Case ID: cal-app_55/html/0642-01.html
Source: Caselaw Access Project
Author: {"author": "WORKS, J.", "license": "Public Domain", "url": "https://static.case.law/"}
Date Created: 2024-08-24T03:29:51.129683

[Civ. No. 3460.
    Second Appellate District, Division Two.—
    December 13, 1921.]
    McCULLOUGH GRAYDON, Respondent, v. JULIA DOANE, Appellant.
    [l] Landlord and Tenant—Action for Forcible Entry—Recovery of Further Rentals—Finding Outside of Pleadings.—In an action in forcible entry and detainer by a tenant against a landlord, the finding that the defendant was not entitled to recover further rentals under the lease between the parties was not justified under the mere averment in the amended answer that plaintiff was indebted to defendant for certain rentals and it appeared from the Context of the paragraph in which the averment was contained that the allegation was made by way of attempt to justify the entry.
    APPEAL from a judgment of the Superior Court of Los Angeles County. Charles Monroe, Judge. Modified and affirmed.
    The facts are stated, in the opinion of the court.
    Clyde R. Burr for Appellant.
    No appearance for Respondent.
   WORKS, J.

This is an action in forcible entry and detainer. At the time of the forcible entry plaintiff was in possession of the entered premises as a tenant of' defendant. Plaintiff had judgment and defendant appeals.

The cause was tried on August 19, 1920, and the trial court found that the value of the use and occupation of the premises from May 17, 1920, the date of the forcible entry, was $150 per month, that plaintiff was damaged by the detention of the property in the sum of $300, and that defendant was “not entitled to recover any further or other rentals for said premises from plaintiff under the existing lease thereon.”
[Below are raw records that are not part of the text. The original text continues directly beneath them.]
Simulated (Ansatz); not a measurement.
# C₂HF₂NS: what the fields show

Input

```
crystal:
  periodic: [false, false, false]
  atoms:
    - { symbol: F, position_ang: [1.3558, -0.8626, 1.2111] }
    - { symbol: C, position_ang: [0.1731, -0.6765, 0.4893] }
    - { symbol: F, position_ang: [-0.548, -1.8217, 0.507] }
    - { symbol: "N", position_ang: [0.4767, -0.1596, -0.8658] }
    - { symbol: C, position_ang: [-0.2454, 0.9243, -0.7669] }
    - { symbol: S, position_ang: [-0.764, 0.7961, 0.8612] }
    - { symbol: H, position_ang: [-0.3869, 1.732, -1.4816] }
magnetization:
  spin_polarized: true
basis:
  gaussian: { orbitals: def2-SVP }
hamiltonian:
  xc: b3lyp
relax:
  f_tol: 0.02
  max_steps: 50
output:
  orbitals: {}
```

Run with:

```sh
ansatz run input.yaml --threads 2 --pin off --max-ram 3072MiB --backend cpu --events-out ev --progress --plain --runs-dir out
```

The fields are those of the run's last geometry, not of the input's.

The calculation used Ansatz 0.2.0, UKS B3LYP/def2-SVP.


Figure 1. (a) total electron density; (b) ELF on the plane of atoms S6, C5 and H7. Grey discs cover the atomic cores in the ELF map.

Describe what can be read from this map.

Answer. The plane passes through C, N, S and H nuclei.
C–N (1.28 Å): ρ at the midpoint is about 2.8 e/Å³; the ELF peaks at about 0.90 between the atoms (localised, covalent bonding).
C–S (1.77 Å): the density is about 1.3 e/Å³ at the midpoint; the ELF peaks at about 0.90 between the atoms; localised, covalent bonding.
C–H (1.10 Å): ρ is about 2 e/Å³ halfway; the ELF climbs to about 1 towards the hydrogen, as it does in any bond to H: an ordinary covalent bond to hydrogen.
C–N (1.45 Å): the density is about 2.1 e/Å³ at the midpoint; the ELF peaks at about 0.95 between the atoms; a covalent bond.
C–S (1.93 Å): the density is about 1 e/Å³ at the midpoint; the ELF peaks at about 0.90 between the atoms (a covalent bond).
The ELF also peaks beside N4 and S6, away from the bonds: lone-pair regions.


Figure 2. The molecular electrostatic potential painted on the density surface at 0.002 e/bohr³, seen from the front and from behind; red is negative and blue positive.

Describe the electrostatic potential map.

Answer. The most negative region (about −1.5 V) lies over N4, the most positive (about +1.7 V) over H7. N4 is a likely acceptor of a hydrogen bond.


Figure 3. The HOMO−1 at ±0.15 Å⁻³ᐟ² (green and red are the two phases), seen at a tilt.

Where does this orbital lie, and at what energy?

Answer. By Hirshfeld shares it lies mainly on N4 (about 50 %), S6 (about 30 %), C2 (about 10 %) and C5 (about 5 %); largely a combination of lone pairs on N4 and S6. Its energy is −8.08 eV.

The first point made by appellant is that there is no support in the evidence for the finding that the value of the use and occupation, from May 17th, was $150 per month. A search of a portion of the reporter’s transcript, which is printed in full as an appendix to appellant’s brief, the appeal being under the alternative method, discloses the fact that plaintiff testified that the rental value of the premises in question during June, July, and August was “in the neighborhood of, I should say, $150 a month.” This testimony does not cover the period from May 17th to 31st, it is true, but we have made no further examination of the record for the purpose of ascertaining whether there is evidence elsewhere in it to cover that period. Granting, merely for the sake of argument, that there is no such evidence, the fact that the finding is incorrect in so far as it refers to that period is immaterial, and the error, if there be any, is harmless. It is to be noted that the judgment for damages covers but two months at the rate of $150 each, while the time from June 1st to August 19th, a period completely embraced within the testimony of the witness, is more than two and a half months.

Appellant contends that there is no evidence to support the finding that defendant is not entitled to recover further rentals under the lease between the parties. We may concede the point, although we do not decide it. The finding is responsive to no allegation in the pleadings. There is an averment in the amended answer to the effect that at the time of the forcible entry respondent was indebted to appellant in certain sums due as rentals for the premises, but the allegation was made, as the context of the paragraph in which it is contained shows, merely by way of attempt, although a fruitless one (Kerr v. O'Keefe, 138 Cal. 415 [71 Pac. 447]; California Products, Inc., v. Mitchell, 52 Cal. App. 312 [198 Pac. 646]), to justify the entry. The question whether appellant can collect “further” or any rentals under the lease was not in the case, and nothing on the subject was in fact carried into the conclusions of the law. The judgment, however, does follow in terms the finding now in question, and disposition must be made of that part of the judgment before an affirmance may result.

Bespondent has filed no brief in the case, and we therefore have been deprived of an aid to which we were entitled and which it was a dereliction on the part of counsel not to extend to us. We make particular mention of the circumstance because of the fact that the number of cases in which we are called upon to perform the labors of counsel, either in whole or in part, is truly alarming.

The judgment is modified by striking therefrom the following: “It is further ordered, adjudged and decreed: That defendant do not recover from plaintiff any other or further rents under the existing lease on said premises.’’ . As so modified the judgment is affirmed.

Finlayson, P. J., and Craig, J., concurred.